Larry Bell is a renowned contemporary American artist, best known for his glass cubes and large-scale sculpture.

Born in Chicago in 1959 he mostly grew up in Los Angeles, where he studied at the Chouinard Art Institute (now part of CalArts), with the intention of becoming a Disney animator. It was at Chouinard where Bell was introduced to abstract art.

Bell is most associated with Light and Space, a West Coast art movement that focused on the perceptual experience that arose from the viewer's interaction with the work itself.

He moved to Venice Beach, following friends including Robert Irwin, Ken Price, and Craig Kauffman. Many recall Bell being the youngest artist on that scene.

His earliest pieces were paintings but soon he began incorporating shards of glass in these pieces which started to resemble cubist works in the angular geometric, three dimensional compositions.

The three-dimensional cases that followed were the natural progression for the artist, and from the shadow box pieces, Bell began to make the body of work he is most known for; cube sculptures on transparent pedestals.

Bell’s sculptures set the artist apart from his contemporaries and the Pace Gallery in New York soon offered him a solo show.

Bell’s surfaces work both as mirrors and windows, sometimes simultaneously. In his 2018 show at the Harwood Museum of Art - Hocus, Pocus & Focus - Bell returned to his roots after years of exploration and experimentation.

In his introduction to this show at the Harwood, Curator Gus Foster explained that “this was not a retrospective”, although it went way back through the archives of the artist’s work. But rather, Bell “sees his exhibitions as extensions of his studio”, inviting the viewer to participate in the process. A theme in his life work.

One walked into a collection of familiar Bell pieces made through the years – all of which are part of the Harwood’s collection. A collection of his mid-career Fragments unframed, hung on the back wall with three mylar mobiles suspended above them.

Exhibited in four of the Harwood’s galleries; three installations downstairs and one upstairs. In another, darkly lit space, three large smokey mirrored installations played with light to trick the eye.
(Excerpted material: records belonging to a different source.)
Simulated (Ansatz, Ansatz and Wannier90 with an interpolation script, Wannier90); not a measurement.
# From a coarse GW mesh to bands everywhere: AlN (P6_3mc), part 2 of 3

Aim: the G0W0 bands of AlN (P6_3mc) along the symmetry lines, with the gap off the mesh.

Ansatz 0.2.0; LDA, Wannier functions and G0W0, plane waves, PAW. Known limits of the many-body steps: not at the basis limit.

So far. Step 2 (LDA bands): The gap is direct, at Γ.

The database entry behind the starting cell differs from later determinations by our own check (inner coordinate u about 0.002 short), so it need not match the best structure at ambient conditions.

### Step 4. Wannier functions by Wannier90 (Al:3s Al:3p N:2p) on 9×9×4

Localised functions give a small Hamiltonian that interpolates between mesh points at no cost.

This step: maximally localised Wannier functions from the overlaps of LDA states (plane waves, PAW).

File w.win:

A upstairs room was hung with the Church Studies (named for the former church/studio they were made in) and a selection of his extensive and important collection of guitars that rival any Rock Star’s.

In the center of the space, two of his Art Deco chairs (the artist occasionally designs furniture ),sat next to each other facing in opposite directions - playing with duality, shadow and light - the cubist in the process of seeing.

Bell is one of the faces on the cover (taken by his friend and long time Taos resident, Dennis Hopper) of Sgt. Pepper's Lonely Hearts Club Band, the iconic 1967 Beatles’ album. His face is pasted into the third row

He has received important grants from, among others, the National Endowment for the Arts and the Guggenheim Foundation and his work is included in many important international and national collections and cultural institutions.,

Bell has lived and worked in Taos for most of his career, while maintaining a studio in Venice. He was the recipient of the 1990 New Mexico Governor's Awards for Excellence in the Arts

When we visited him at his Taos Annex recently Bell was still recovering from a sudden bout of illness but seemed to be on the mend. We had gone there to ask Bell which artists working in Taos, were on his short list.

He responded generously. “Oh the first thing you’ve got to do,” he said, “is see them in their studios. That’s where you’ll see their best work.”

We questioned that in light of the fact we were interviewing him for the Gallery Guide.

“Just ask the gallery’s to arrange the visits and it will be fine.” He assured us, as he led us through the “guitar room.” the vast space hung salon style presently with all of his guitars. A collection began as a boy who had a hearing problem, when he discovered he could hear, and play, twelve-string guitars.

Across a short alleyway, sits Bell’s own studio; his laboratory, complete with a huge tank which is his secret weapon in assisting him get the surfaces that are his signature.

When Bell first saw the former commercial laundry facility, it was in ruins.

“­The roof was caving in. It was a total mess,” he says, “but there were four walls and it was cheap.”

When we entered the work space, we were greeted by geometric pieces of colored glass, some were built into cubes - prototypes for much larger sculptures - like the ones at the Harwood, but in living color.

He had just returned from a show in NYC at Hauser & Wirth, where he had taken over the ground floor of its Chelsea location for “Still Standing”, an exhibit of three Standing Walls, scale models for other freestanding pieces, and three new cubes in a show filled with glorious color.

The crazy mylar mobiles were catching the last rays of afternoon light as we asked Bell whom we should visit next.

“Oh there are some great artists to see here in Taos.” He exclaimed. “Tom Dixon, Marcia Oliver, they both make interesting work.” He said, citing two of Taos’ most important, post Taos Modern moderns - each continuing in the footsteps of, and building on the legacy of Agnes Martin, with their abstractions and other worldly sight.

We ask about two of the artists we have already visited and he says he has bought work from each of them. Smiling, he asked, “did you see their studios?”